Re: Quoted strings in "encoding sniffing algorithm" "get an attribute" from Philip Taylor on 2008-05-22 (public-html@w3.org from May 2008)

From: Philip Taylor <pjt47@cam.ac.uk>
Date: Thu, 22 May 2008 14:25:18 +0100
To: Ian Hickson <ian@hixie.ch>
CC: HTML WG <public-html@w3.org>
Message-ID: <4835743E.2090104@cam.ac.uk>

Ian Hickson wrote:
> I've [...] tried to fix something that I think was wrong 
> with another part of the algorithm, but I'm not sure that part was 
> correct. Please let me know if r1667 was completely right.

That was changing

   "7. If the byte at position is not 0x3D (ASCII '='), abort the "get 
an attribute" algorithm. Move 'position' back to the previous byte. The 
attribute's name is the value of attribute name, its value is the empty 
string."

to

   "7. If the byte at position is not 0x3D (ASCII '='), abort the "get 
an attribute" algorithm. The attribute's name is the value of attribute 
name, its value is the empty string."

Step 7 can only be reached via step 6 ("spaces"), and step 6 can only be 
reached from "[If the byte at 'position' is a space] Jump to the step 
below labeled spaces". (By the way, this reminds me why people don't 
write programs entirely with 'goto' any more.)
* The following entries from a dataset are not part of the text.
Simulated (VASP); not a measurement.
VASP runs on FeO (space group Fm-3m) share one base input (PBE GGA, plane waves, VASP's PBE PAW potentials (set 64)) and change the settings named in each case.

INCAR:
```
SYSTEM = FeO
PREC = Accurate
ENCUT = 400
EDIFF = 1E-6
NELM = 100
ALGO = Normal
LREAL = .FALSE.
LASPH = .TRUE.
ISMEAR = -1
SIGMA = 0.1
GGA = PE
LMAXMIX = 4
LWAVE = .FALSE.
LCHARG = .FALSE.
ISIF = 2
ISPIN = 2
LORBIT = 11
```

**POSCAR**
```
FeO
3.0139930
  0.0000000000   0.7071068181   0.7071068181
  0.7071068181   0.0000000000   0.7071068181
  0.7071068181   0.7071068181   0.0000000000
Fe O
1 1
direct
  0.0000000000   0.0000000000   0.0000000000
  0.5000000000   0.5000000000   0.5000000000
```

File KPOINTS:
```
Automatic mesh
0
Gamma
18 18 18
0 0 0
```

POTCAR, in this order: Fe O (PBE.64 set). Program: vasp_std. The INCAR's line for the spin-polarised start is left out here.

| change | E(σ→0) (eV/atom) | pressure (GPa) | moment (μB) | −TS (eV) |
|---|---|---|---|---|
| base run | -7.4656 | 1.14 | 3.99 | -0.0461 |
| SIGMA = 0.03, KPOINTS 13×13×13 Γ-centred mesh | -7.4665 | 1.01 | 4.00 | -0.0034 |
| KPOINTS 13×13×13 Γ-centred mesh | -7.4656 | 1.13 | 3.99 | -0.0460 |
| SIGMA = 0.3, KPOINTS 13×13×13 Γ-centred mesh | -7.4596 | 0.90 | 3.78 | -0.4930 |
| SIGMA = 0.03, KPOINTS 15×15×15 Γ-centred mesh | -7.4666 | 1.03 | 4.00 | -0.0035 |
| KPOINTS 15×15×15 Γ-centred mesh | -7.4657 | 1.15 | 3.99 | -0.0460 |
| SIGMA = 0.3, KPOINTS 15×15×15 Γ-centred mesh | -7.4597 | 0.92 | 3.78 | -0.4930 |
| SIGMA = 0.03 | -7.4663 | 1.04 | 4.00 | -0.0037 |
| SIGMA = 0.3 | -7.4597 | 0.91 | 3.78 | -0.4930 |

So, moving 'position' back in step 7 will always move it onto a space 
character. An attribute will always be returned, and so the code that 
calls "get an attribute" will always either abort or immediately call 
"get an attribute" again, and "get an attribute" will always skip over 
the leading space at 'position'.

So I think (not with extreme confidence) that the change to the spec 
never has any effect at all. (I've also tested the change in my 
implementation of this algorithm, and can't find any cases where it does 
have an effect, though they were very non-extensive tests.)

-- 
Philip Taylor
pjt47@cam.ac.uk

Received on Thursday, 22 May 2008 13:26:04 UTC